With the Central Board of Direct Taxes (CBDT) refusing its plea on tax arrears, Mahindra Satyam has moved the Andhra Pradesh High Court, challenging the Board's directive to pay Rs 616 crore in tax arrears for the questionable period of 2002-2008 when its former Chairman, Mr B. Ramalinga Raju, fudged financial numbers and led it into a deep crisis.

“It is not a fair demand. The company cannot pay tax on an income that never existed,” said Mr Vineet Nayyar, Chairman of Mahindra Satyam.

Though the scrip had taken a beating initially on the BSE after the news, Mahindra Satyam's shares closed at Rs 67.20 slightly higher than yesterday's close of Rs 67.05. The IT services company, which also sought stay of the proceedings initiated by the IT Department to recover the amount, said the Department, instead, should refund Rs 200 crore the company paid in excess of the actual tax demand.

The company had appealed to CBDT, seeking relief from re-opening of past assessments for the assessment years 2003-04 to 2008-09. “The Board had turned down our plea and we have moved the High Court on Tuesday,” Mr Nayyar said.

“Mr Ramalinga Raju had taken foreign tax credits to the tune of Rs 345 crore. It was found out to be fudged. Now, we are asked to pay Rs 616 crore including the interests on the tax liability,” said Mr Vineet Nayyar.

The question of foreign tax credits would not arise as it was based on fraudulent figure. Demanding a refund of Rs 200 crore taxes paid in excess, he termed it a curious situation. When the Central Bureau of Investigation (CBI) and the Serious Frauds Investigation Office (SFIO) accepted that the company had paid excess taxes, the IT Department was asking for Rs 616 crore.

Defending his case, he said the Union Government had submitted an affidavit in the Company Law Board, as it stepped in to bail out Satyam Computer Services from sinking, and agreed that Satyam would be allowed to restate its accounts in relaxation of rules. While acknowledging that the financial statement of a company could not be altered one year after it was approved by the annual general meeting, Mr Nayyar said he was relying on Section 119 C that said that CBDT could relax rules when a company faced an unprecedented hardship.

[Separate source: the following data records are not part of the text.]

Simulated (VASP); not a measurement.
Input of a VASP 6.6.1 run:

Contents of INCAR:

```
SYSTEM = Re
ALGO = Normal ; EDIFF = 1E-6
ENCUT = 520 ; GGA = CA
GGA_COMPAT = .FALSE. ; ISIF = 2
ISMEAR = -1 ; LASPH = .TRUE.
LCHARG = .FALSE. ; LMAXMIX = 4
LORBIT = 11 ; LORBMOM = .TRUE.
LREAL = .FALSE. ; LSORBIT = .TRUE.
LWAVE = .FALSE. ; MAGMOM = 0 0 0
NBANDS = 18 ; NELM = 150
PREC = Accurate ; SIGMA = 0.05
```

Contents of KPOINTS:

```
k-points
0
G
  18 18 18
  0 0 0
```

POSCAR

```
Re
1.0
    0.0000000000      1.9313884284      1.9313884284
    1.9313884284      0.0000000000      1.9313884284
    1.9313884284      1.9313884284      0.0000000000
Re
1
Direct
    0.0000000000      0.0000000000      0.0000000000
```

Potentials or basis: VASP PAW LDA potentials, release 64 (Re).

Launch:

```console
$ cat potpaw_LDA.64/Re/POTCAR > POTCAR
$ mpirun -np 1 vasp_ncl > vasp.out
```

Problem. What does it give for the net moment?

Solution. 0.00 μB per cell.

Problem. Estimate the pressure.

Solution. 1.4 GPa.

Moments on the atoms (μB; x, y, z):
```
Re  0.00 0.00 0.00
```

Mr P.K. Agarwal of equity research firm Purple Line Investment Advisors felt that there could be little impact of the development on share price. “The market has already taken this in stride. On the face of it, the company has a point. There cannot be a tax where there is no income,” he said.

He, however, said that not all information was available in public domain. Documents that found the revenues fudged and inflated were not accessible for review.